Antony Mlelwa / 27 Feb, 2025

In February 2025, Bybit, a prominent cryptocurrency exchange, experienced a significant security breach resulting in the theft of approximately $1.5 billion in Ethereum. This incident has sparked discussions within the crypto community about potential responses, including the feasibility of implementing a blockchain rollback to reverse the malicious transactions.


The Bybit Hack: A Brief Overview

The breach occurred during a routine transfer from Bybit's cold wallet to a warm wallet. Attackers exploited this process by manipulating the transaction, gaining control over the cold wallet, and transferring 401,000 Ethereum to an unknown address. Bybit's CEO, Ben Zhou, assured users that the company remains solvent and that all client assets are backed 1:1, even if the stolen funds are not recovered. 


Calls for an Ethereum Rollback

In the aftermath of the hack, some industry figures proposed a rollback of the Ethereum blockchain to reverse the illicit transactions. This suggestion draws parallels to the 2016 DAO hack, where the Ethereum community implemented a hard fork to return stolen funds. Proponents argue that, given the precedent, a similar action could be justified to maintain trust and security within the ecosystem. 



Challenges and Technical Barriers

However, implementing a rollback in this scenario presents significant challenges:

Transaction Legitimacy: The attackers executed transactions that appeared legitimate, as they were properly signed and adhered to Ethereum's protocol rules. Unlike the DAO hack, where the exploit was due to a vulnerability within a smart contract, the Bybit hack involved compromised credentials, making it difficult to distinguish malicious transactions from legitimate ones on the blockchain. 


Decentralization and Consensus: Ethereum operates on a decentralized network, and implementing a rollback would require broad consensus among the community, miners, and node operators. Achieving such agreement is complex and could lead to divisions within the community, as seen during the DAO incident.

Immutability Principle: One of blockchain's core tenets is immutability—the idea that once data is recorded, it cannot be altered. Reversing transactions could undermine this principle, potentially affecting trust in the network's reliability and consistency.
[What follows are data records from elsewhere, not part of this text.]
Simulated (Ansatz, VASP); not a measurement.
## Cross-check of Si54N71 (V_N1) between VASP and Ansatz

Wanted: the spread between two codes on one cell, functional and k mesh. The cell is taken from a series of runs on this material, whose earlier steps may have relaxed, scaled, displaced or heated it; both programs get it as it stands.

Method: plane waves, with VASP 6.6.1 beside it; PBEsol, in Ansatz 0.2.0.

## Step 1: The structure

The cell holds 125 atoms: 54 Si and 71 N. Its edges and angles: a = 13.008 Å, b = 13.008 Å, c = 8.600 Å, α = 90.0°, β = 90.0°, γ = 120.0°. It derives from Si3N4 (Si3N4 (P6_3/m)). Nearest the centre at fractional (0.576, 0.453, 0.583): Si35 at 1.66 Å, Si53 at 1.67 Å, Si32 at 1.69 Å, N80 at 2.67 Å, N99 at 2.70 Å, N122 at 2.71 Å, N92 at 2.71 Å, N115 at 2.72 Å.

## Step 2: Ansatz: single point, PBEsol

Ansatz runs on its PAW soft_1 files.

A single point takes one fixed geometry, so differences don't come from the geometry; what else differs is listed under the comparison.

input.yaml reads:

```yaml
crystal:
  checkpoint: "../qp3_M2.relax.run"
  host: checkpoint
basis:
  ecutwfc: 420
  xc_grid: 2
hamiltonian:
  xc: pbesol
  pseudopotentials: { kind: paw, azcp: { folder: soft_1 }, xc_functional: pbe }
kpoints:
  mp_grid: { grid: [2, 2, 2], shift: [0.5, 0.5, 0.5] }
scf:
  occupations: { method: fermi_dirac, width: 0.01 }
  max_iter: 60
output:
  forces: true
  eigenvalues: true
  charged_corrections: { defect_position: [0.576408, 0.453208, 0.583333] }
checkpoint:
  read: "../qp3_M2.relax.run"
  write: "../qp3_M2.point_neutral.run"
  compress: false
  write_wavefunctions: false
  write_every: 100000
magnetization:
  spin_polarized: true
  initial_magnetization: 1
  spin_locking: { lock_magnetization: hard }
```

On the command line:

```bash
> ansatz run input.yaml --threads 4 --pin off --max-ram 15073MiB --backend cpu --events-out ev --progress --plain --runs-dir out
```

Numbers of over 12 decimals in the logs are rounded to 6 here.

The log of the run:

Scope of Impact: The DAO hack involved a smart contract with a 30-day withdrawal delay, providing a window for intervention before the funds were moved. In contrast, the Bybit hack resulted in immediate transfers to the attackers' addresses, leaving no opportunity to intercept the funds before they were dispersed. 


Conclusion

While the idea of a blockchain rollback has been proposed in response to the Bybit hack, the technical and philosophical challenges make it an impractical solution. The Ethereum community continues to prioritize security enhancements and preventive measures to protect against future incidents, emphasizing the importance of robust security practices among exchanges and users alike.